I really enjoy sparring with people that have different MA backgrounds. This can only help if done with the right intention. I do not compete in Aikido however, because even at the highest level of training you cannot execute the techniques you might really want to without causing serious injury.

When competing in boxing for example, I pull out all the stops. The idea is to dominate your opponent from the start and knock him out. That's the name of the game. This means I can use ANY "Boxing" technique in my toolbox to accomplish this goal. I'm giving 100% and hopefully my opponent is also. We both accept the risk of injury here. Yes, there are rules in boxing as well however, the rules here do not prevent me from executing ANY of my "boxing" techniques. The same cannot be said for martial arts competition.

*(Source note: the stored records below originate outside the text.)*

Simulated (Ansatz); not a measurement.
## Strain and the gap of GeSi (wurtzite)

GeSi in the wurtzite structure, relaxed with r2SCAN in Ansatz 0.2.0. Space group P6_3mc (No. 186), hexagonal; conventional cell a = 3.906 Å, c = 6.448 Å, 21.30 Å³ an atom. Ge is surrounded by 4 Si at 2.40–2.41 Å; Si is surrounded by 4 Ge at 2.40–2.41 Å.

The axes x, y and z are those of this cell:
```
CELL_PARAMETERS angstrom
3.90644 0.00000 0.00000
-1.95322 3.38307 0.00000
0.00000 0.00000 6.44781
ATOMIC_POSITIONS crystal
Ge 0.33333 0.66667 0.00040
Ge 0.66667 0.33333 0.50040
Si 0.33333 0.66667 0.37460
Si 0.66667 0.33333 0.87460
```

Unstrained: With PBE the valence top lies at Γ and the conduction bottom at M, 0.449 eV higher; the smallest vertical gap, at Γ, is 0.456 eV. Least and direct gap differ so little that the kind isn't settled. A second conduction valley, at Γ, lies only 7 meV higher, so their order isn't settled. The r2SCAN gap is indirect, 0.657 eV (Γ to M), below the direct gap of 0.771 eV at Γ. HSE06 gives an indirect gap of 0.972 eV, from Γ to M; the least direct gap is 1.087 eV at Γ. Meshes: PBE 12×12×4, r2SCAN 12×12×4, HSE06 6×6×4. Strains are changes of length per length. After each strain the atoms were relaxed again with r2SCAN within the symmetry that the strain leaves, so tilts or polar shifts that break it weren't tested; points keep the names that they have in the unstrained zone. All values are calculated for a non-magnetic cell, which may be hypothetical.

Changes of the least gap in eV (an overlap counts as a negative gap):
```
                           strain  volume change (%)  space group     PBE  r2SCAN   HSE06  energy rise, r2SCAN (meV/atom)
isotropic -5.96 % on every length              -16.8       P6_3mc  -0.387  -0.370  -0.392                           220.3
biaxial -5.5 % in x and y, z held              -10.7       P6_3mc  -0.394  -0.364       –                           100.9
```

You cannot go 100% in Aikido (or other martial arts) competition without someone getting seriously injured or perhaps killed. Therefore, a true measure of ones ability will never be realized while competing. True "competition" is not allowed. I feel the same about "sport Judo". The Olympic committee had to strip techniques from Judo to prevent people from getting seriously injured while "competing". Is this then really Judo that they are competing in? Some say yes, some say no. To me, this would be the same as the boxing commision ruling that you can no longer use left hooks to the head because too many people have suffered injury. As soon as you put restrictions on the use of technique you limit that persons true abilities. "Competition" then becomes some watered down activity that does not allow the participants to realize their full potential. Personally, I choose not to "compete" in martial arts because of these limits. Even if we could go all out, I wouldn't want to risk that kind of injury to me or my opponent.........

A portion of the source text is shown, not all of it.